I was on my own during this stage of Viana's design and development era as my co-designers opted for other roles and projects.

There were a couple of challenges that I had to carry on during my first three months:

  1. Developers, testers, and stakeholders had a difficult time accessing our Adobe XD files
  2. There were too many Adobe XD prototype links spread across different functionalities
  3. Bigger file size meant that our computers would crash almost every single day
  4. Design inconsistency
  5. Multiple CSS stylesheets

Access to Adobe XD Files & the abundance of prototype links

Our designs were hard to keep track and update. Our stakeholders would need to bookmark multiple links just to keep up with our progress. For every new functionality, there had to be a new link. Adobe had to be downloaded before they could access our UIs and this proved to slow development down.

Bigger file size

An evolving system on different platforms meant that our Adobe XD file was getting bigger day by day. And it was clear to us that Adobe XD wasn't cut out for our use case. There were more frustrations than joys, from losing important progress to eating up majority of our RAM, which meant we had to reduce our software consumption, quitting our browser tabs and all that stuff. Files would load for an hour, and we were losing so much time being productive.

Design inconsistency

Multiple designers working on a project with no solid design system is a recipe for trouble and confusion. As a result, users were burdened learning difficult systems and teams were not functioning efficiently. There wasn't a cohesive experience when designing for our web portal, no guidelines, no single source of truth of copywriting guidelines, and there was a lack of documentation.

Multiple stylesheets

When we started designing Viana, there was already an existing proof of concept portal that we had to build up on. As multiple designers came into the picture coupled with a lack of communication with front-end developers, our web portal had a mix of styles and colors making it quite convoluted.

CSS audit results

Where did I start?

My goal was to empower cross-functional teams perform at their best. This meant that we should be able to think like one organism and align ourselves from ideation, design, development, deployment, and testing.

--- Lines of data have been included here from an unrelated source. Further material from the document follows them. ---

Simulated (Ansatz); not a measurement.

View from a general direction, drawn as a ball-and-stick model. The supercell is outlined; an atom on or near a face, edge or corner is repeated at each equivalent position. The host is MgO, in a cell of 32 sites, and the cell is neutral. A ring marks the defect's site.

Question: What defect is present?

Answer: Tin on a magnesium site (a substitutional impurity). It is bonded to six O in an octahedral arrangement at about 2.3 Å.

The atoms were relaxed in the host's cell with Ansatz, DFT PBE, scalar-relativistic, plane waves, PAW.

So how did we go about it?

Research and stakeholder buy-in

Besides building our design system, there were still quite a number of problems I had to face and it all traced back to Adobe XD. Why was our team performing inefficiently at our tasks? I consulted with a couple of mentors from outside our company and they confirmed what I had in mind all along: Adobe XD wasn't ideal for a system as big as Viana.

And so we decided to switch.

Of course that had to go through executive approval and convincing our team members from the design to the development team to adopt a new design application. After thorough research, consultations, and selling the idea to high-level executives (through back and forth emails), we finally decided to switch to Figma.

We migrated from Adobe XD to Figma using the XDtoSketch tool, which is a paid application that helped simplify the process.

This is how chaotic our Adobe XD file was. Our web, mobile, and desktop screens were all in one page.

Next, I focused on building a component system to make building across platforms with multiple designers a breeze.

My first order of business had to be researching on best practices from teams like IBM, Google Material Design (fun fact: our typography scale was based on this), and Atlassian. I also looked at existing SaaS products that we could emulate (Atlassian, Google, and Microsoft, were my top favorites). You could find more of them on the Design Systems repo website.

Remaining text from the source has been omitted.